While drafting a CEP plan is not strictly necessary to implement any of the other tools on this site, they can be valuable to help structure your efforts towards improving water conservation, efficiency and productivity. More information on CEP plans can be found here.
Water Recovery, Reclamation, Reuse and Recycling
According to the Polis Project for Ecological Governance, more than two thirds of municipal water use does not require drinking quality water. Reusing or recycling water for uses like flushing toilets, outdoor irrigation, or industrial use can provide savings of up to 50 percent of water use. Even more significant savings can be achieved with system-wide reuse programs.
There are many examples of how municipalities in Alberta have undertaken action to reduce their water use footprint. The City of Calgary Fire Department’s training program utilizes water from man-made wetlands. Afterwards, the water is recaptured, treated, and then reused again. Strathcona County has launched an app for seasonal work crews that allows them to easily update information and perform better water management for spring checks, valves, hydrant painting, and fall checks. This GIS technology results in more efficient work crews, less waste, less water flowing, and less duplication of already completed work.
The Government of Alberta provides guidelines and regulatory requirements on rainwater harvesting and reclaimed wastewater here.
The enactment of municipal bylaws imposing water conservation or efficiency measures is common and can be an effective way to conserve water. There are a number of legal restrictions and requirements that municipalities can implement, ranging from very specific, targeted programs that restrict lawn watering to certain days of the week, to broad restrictions that require all residential, commercial, and industrial water users to prevent any wasting of water.
Water scarcity bylaws:
Regardless of whether water supply is currently an issue for a municipality, a bylaw that that gives the municipality powers to control water usage during times of scarcity can be beneficial. y. These bylaws generally outline different stages, granting the municipality increased powers to ban water usage dependent on the level of drought. Stage 1 often features restrictions on types of water use or specifying certain times of day that it is permissible to water the lawn, while the final stage is usually an outright ban on all outdoor water use. Municipalities typically advertise the restrictions/ban to their residents through local media and roadside signs or billboards. By passing a bylaw like this, your municipality is better prepared in the event of drought, and will not need to scramble to deal with the situation.

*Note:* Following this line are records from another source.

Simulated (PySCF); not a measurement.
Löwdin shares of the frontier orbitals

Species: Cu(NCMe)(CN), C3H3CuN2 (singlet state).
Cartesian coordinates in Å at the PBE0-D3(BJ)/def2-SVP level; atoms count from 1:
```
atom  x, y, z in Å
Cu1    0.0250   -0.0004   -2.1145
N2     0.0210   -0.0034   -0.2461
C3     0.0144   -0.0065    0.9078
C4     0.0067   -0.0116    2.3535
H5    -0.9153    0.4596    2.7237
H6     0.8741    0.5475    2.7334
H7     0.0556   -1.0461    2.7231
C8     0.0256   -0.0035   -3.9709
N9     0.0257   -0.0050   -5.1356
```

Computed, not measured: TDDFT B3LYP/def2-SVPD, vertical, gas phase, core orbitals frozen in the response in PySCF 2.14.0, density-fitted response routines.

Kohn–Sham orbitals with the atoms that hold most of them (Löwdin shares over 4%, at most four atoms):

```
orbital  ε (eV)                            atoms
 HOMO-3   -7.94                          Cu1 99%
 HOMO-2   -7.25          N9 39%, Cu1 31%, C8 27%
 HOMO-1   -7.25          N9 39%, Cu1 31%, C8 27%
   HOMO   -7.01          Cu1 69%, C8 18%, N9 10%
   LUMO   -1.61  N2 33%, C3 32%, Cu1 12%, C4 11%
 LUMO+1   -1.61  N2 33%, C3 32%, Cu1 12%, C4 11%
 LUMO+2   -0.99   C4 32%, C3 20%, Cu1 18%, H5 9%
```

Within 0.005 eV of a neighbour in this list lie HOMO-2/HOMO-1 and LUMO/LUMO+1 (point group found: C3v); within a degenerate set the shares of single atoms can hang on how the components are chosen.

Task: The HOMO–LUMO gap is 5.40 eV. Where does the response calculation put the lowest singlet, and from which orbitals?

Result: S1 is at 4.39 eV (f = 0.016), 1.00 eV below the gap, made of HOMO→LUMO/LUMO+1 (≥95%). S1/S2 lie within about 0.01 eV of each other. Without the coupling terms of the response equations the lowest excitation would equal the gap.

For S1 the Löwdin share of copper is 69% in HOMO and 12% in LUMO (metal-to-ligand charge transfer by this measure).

Programs like outdoor water use restrictions can be useful for municipalities that see water usage peak to unsustainable rates in the summer, but may not be useful if water consumption remains relatively constant throughout the year. Bylaws which promote or encourage water efficiency can reduce year-round demand. Examples of efficiency bylaws include mandating the use of high-efficiency fixtures, requiring homes to be connected to a water meter, or banning excessive water use. However, many consumers in Alberta are already purchasing high-efficiency fixtures and taking action to reduce their water use whether water efficiency bylaws exist. It is important to fully understand the scope of water usage in your community before moving ahead with time and resource-consuming work to develop bylaws.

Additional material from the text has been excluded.